Knockemstiff was rightly praised by everyone from The New York Times to Chuck Palahniuk (“more engaging than any new fiction in years”) to literary savant Michael Silverblatt, whose incisive KCRW radio show Bookworm featured an interview with the author.
Born and raised in the actual Knockemstiff (a small, decaying town about an hour east of Cincinnati), Pollock quit high school his junior year (several decades later he would earn a graduate degree in English at Ohio State) to work in a meatpacking plant. It wasn’t long before he moved on to a paper mill in nearby Chillicothe, Ohio, where he worked for nearly 30 years and which was no doubt the inspiration for many of Pollock's dead-end characters and depraved narrative turns — think Harmony Korine's Gummo as described by Raymond Carver.
Now comes Pollock's first full-length novel, the unsurprisingly grim-titled The Devil All the Time, freshly published in hardback this week by Doubleday. I've yet to partake (my copy arrived at the office late last week), but it's already garnering rave reviews, including this blurb from Esquire magazine: “So humid is The Devil All the Time with moral grime that the characters seem always to be gasping for a breath of divine intervention — some through prayer, others through murder and creepy sex.”
Given the tough, perpetually debauched subject matter of Pollock's stories, it might come as a surprise to know that he's one of the most genial, accommodating author's I've ever encountered. In 2008 I moderated a short-story panel at the Books by the Banks festival called “The Short Story: Dead or Alive (We’d Like to Know)." It featured Pollock, whose Knockemstiff was getting a lot of attention at the time, and Moira Crone, a gifted short-story writer from New Orleans (check out her collection Dream State, among others). (Read my 2008 pre-Books by the Banks feature on Pollock here.)

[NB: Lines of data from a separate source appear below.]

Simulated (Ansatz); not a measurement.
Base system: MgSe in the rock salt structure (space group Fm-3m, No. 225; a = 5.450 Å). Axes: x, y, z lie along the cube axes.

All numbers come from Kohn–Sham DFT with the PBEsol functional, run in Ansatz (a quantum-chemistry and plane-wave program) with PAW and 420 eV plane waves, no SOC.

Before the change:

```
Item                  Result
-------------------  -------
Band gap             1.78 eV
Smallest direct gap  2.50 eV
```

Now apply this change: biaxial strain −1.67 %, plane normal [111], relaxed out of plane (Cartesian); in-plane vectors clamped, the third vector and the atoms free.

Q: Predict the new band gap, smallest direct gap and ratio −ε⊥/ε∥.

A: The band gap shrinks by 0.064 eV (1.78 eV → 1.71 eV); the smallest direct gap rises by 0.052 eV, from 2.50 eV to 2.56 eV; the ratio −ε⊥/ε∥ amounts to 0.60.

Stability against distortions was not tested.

After the panel — during which we decided that the short story wasn't in fact dead, just under-appreciated — I grabbed lunch with Pollock, who proceeded to tell me about his Ohio roots, his encounter with the slightly eccentric Rosenblatt and more about his unconventional route to published author. I told him about my Ohio roots, my odd fascination with Rosenblatt's Bookworm and my slightly unconventional route to published journalist.
Of course, you don't have to take my positive, reassuring opinion of Pollock seriously — stop by Joseph-Beth Booksellers, where the he'll with be talking about The Devil All the Time, tomorrow night (7 p.m. July 14, to be exact) to find out for yourself.